I remember the moment as if it were yesterday. I was eight years old and in the third grade at Heard Elementary School in Macon, Georgia. The beginning of a new school year. The beginning of a new school day. The beginning of a humiliating experience.
“Neal,” the teacher called out, “Please stand up.” I obeyed. “Didn’t you do something wrong this morning while you were getting ready for school?”
I froze in fear and frantically began to try to discover what she might be talking about so I could sit down.
“Young man, walk slowly to the front of the room, please.” I started the long trek up to the front. “Now, class, can you help Neal figure out what he did wrong this morning?”
The other students were so glad that they weren’t me that they relaxed, then a few started to giggle.
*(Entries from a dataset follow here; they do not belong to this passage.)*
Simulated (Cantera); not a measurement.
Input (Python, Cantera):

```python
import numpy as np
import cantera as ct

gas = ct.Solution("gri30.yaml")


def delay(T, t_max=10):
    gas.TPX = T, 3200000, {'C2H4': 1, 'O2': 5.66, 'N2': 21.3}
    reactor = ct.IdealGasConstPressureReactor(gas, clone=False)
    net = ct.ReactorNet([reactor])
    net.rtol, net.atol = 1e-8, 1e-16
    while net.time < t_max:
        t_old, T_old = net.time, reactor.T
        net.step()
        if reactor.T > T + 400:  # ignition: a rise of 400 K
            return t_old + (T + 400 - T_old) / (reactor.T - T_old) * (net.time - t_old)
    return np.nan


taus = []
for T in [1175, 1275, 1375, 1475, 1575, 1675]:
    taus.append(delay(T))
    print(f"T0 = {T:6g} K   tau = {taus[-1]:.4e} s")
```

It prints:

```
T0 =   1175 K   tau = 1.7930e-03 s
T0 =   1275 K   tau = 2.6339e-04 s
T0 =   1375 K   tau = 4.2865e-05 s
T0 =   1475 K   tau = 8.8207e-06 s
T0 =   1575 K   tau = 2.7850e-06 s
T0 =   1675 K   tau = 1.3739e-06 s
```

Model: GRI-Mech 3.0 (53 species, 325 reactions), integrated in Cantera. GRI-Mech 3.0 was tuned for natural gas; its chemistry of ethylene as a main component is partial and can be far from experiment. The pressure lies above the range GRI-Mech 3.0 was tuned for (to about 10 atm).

“I know! I know!” big-mouthed Mary Beth shouted. “It’s his shoes!” And she was right: As I looked down, I realized that I had my new black and white saddle oxfords on the wrong feet! The shoes were pointing in the opposite directions. For a very shy eight-year-old, how embarrassing. And how I despised that teacher for destroying my sense of safety in her classroom. I never thought of her the same again.
Just a few doors down the hall in the domain of Heard’s drama department lived Mrs. Ligdon. Oh what a different species of teacher she was. I remember just as clearly as the shoes episode my first feeble attempt at acting. And why? Because I was the STAR of the third grade play. My mother made my little hispanic costume, and I performed with a small group The Mexican Hat Dance.
As I stood in the auditorium’s wings, nervously awaiting the play’s opening, Mrs. Ligdon came up to me, leaned over and whispered, “Neal, you really are a star! And your sombrero looks spectacular! You were chosen for this part because you are the very best actor and dancer for it. NOBODY could take your place.”
I felt special, and I performed, well, spectacularly–at least that’s what Mrs. Ligdon said. And I believed her! It wasn’t until several years later when my little brother was in one of Mrs. Ligdon’s plays that I discovered the secret to her success as a teacher and a motivator. Mrs. Ligdon somehow made every student that she worked with feel as if he or she were the star.
Two very different teachers. One little boy. Two very different learning and living experiences
Psychologists tell us that we all need the Three A’s in order to live happy lives: Acceptance, Affection and Approval. I believe they’re right. We thrive off of encouragement. And the clearest illustration of encouragement (and its opposite) I’ve ever seen is in the metaphor of “Balcony People” and “Basement People.”
Balcony people are those folks in your life who encourage you, lift you up, give of themselves to you in some way. They make you feel valuable and important. They climb the steps up into your balcony, lean over the railing, gaze back down at you as you struggle through life and yell, “You can make it! Keep going!” I love running (okay jogging) (okay maybe fast walking) 5 and 10K roadraces, especially when people along the race route scream, “Hey, Number 784, you’re looking good! Keep it up!” (Perhaps not so much when they yell, “But maybe next time you can join the adults instead of the Kiddie Run. Still looking good though!”)
A second category of people do just the opposite. Basement people trudge down the steps into your basement, where it’s dark and dank and maybe a bit depressing…and they try to pull you down with them. They ain’t fun to hang with.
We all have balconies, and we all have basements. And we’ve all probably been up in other people’s balconies and down in their basements.
More about this later. For right now, stay outta my basement please!